[BugFix] Fix Isaac (#2072)

Vincent Moens · web-flow · commit 23e21218703a · 2024-04-25T15:30:57.000+01:00
diff --git a/test/test_libs.py b/test/test_libs.py
@@ -2,17 +2,7 @@
 #
 # This source code is licensed under the MIT license found in the
 # LICENSE file in the root directory of this source tree.
-import importlib
-import os
-from contextlib import nullcontext
-from pathlib import Path
-
-from torchrl._utils import logger as torchrl_logger
-
-from torchrl.data.datasets.gen_dgrl import GenDGRLExperienceReplay
-
-from torchrl.envs.transforms import ActionMask, TransformedEnv
-from torchrl.modules import MaskedCategorical
+import importlib.util
 
 _has_isaac = importlib.util.find_spec("isaacgym") is not None
 
@@ -21,11 +11,13 @@
     import isaacgym  # noqa
     import isaacgymenvs  # noqa
     from torchrl.envs.libs.isaacgym import IsaacGymEnv
-
 import argparse
 import importlib
+import os
 
 import time
+from contextlib import nullcontext
+from pathlib import Path
 from sys import platform
 from typing import Optional, Union
 
@@ -57,7 +49,8 @@
     TensorDictSequential,
 )
 from torch import nn
-from torchrl._utils import implement_for
+
+from torchrl._utils import implement_for, logger as torchrl_logger
 from torchrl.collectors.collectors import SyncDataCollector
 from torchrl.data import (
     BinaryDiscreteTensorSpec,
@@ -74,6 +67,8 @@
 )
 from torchrl.data.datasets.atari_dqn import AtariDQNExperienceReplay
 from torchrl.data.datasets.d4rl import D4RLExperienceReplay
+
+from torchrl.data.datasets.gen_dgrl import GenDGRLExperienceReplay
 from torchrl.data.datasets.minari_data import MinariExperienceReplay
 from torchrl.data.datasets.openml import OpenMLExperienceReplay
 from torchrl.data.datasets.openx import OpenXExperienceReplay
@@ -114,13 +109,21 @@
 from torchrl.envs.libs.robohive import _has_robohive, RoboHiveEnv
 from torchrl.envs.libs.smacv2 import _has_smacv2, SMACv2Env
 from torchrl.envs.libs.vmas import _has_vmas, VmasEnv, VmasWrapper
+
+from torchrl.envs.transforms import ActionMask, TransformedEnv
 from torchrl.envs.utils import (
     check_env_specs,
     ExplorationType,
     MarlGroupMapType,
     RandomPolicy,
 )
-from torchrl.modules import ActorCriticOperator, MLP, SafeModule, ValueOperator
+from torchrl.modules import (
+    ActorCriticOperator,
+    MaskedCategorical,
+    MLP,
+    SafeModule,
+    ValueOperator,
+)
 
 _has_d4rl = importlib.util.find_spec("d4rl") is not None
 
@@ -3084,22 +3087,28 @@ def test_data(self, dataset):
 )
 @pytest.mark.parametrize("num_envs", [10, 20])

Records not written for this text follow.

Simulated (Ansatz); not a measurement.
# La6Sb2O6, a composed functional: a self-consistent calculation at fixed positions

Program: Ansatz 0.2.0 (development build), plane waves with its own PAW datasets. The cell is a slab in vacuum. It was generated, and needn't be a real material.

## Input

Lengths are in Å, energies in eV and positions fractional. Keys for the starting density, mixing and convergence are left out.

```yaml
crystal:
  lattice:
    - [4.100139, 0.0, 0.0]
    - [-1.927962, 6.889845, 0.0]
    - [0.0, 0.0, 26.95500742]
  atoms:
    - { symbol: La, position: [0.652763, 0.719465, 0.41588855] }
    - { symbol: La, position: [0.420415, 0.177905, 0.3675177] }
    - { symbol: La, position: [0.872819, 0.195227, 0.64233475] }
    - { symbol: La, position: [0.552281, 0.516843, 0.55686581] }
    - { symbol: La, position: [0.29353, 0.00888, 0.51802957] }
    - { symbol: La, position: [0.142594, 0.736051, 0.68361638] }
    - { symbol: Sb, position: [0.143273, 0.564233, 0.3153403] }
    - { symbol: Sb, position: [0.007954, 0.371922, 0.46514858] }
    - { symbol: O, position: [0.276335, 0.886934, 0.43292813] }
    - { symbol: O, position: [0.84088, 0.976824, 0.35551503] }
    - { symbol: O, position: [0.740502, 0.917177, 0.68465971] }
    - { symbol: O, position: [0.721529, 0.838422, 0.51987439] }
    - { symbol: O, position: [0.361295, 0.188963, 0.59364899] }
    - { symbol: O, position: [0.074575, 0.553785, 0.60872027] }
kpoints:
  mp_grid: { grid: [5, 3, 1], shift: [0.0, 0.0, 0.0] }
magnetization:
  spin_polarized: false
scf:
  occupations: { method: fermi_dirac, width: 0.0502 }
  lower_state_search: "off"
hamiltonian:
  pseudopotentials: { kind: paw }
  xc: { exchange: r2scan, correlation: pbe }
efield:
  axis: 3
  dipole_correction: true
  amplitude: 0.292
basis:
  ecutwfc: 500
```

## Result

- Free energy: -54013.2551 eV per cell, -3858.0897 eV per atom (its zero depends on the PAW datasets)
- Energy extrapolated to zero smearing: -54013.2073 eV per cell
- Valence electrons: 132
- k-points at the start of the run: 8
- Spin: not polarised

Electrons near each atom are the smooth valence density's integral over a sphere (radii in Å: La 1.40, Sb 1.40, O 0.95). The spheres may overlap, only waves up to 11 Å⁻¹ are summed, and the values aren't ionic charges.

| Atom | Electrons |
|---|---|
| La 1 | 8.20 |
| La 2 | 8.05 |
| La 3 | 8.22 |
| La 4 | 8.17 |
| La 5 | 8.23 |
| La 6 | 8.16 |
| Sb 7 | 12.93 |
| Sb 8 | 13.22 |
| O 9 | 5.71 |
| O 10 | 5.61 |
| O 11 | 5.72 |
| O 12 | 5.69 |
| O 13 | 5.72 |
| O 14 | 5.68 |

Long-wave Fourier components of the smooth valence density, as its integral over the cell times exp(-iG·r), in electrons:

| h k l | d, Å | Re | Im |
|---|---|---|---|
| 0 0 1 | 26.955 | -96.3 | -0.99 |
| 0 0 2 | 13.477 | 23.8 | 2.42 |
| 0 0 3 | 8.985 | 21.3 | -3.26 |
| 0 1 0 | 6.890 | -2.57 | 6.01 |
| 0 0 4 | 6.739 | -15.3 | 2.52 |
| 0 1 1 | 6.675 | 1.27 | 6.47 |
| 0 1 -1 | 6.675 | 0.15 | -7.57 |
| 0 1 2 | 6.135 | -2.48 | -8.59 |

 @pytest.mark.parametrize("device", get_default_devices())
+@pytest.mark.parametrize("from_pixels", [True, False])
 class TestIsaacGym:
     @classmethod
-    def _run_on_proc(cls, q, task, num_envs, device):
+    def _run_on_proc(cls, q, task, num_envs, device, from_pixels):
         try:
-            env = IsaacGymEnv(task=task, num_envs=num_envs, device=device)
+            env = IsaacGymEnv(
+                task=task, num_envs=num_envs, device=device, from_pixels=from_pixels
+            )
             check_env_specs(env)
             q.put(("succeeded!", None))
         except Exception as err:
             q.put(("failed!", err))
             raise err
 
-    def test_env(self, task, num_envs, device):
+    def test_env(self, task, num_envs, device, from_pixels):
         from torch import multiprocessing as mp
 
         q = mp.Queue(1)
-        proc = mp.Process(target=self._run_on_proc, args=(q, task, num_envs, device))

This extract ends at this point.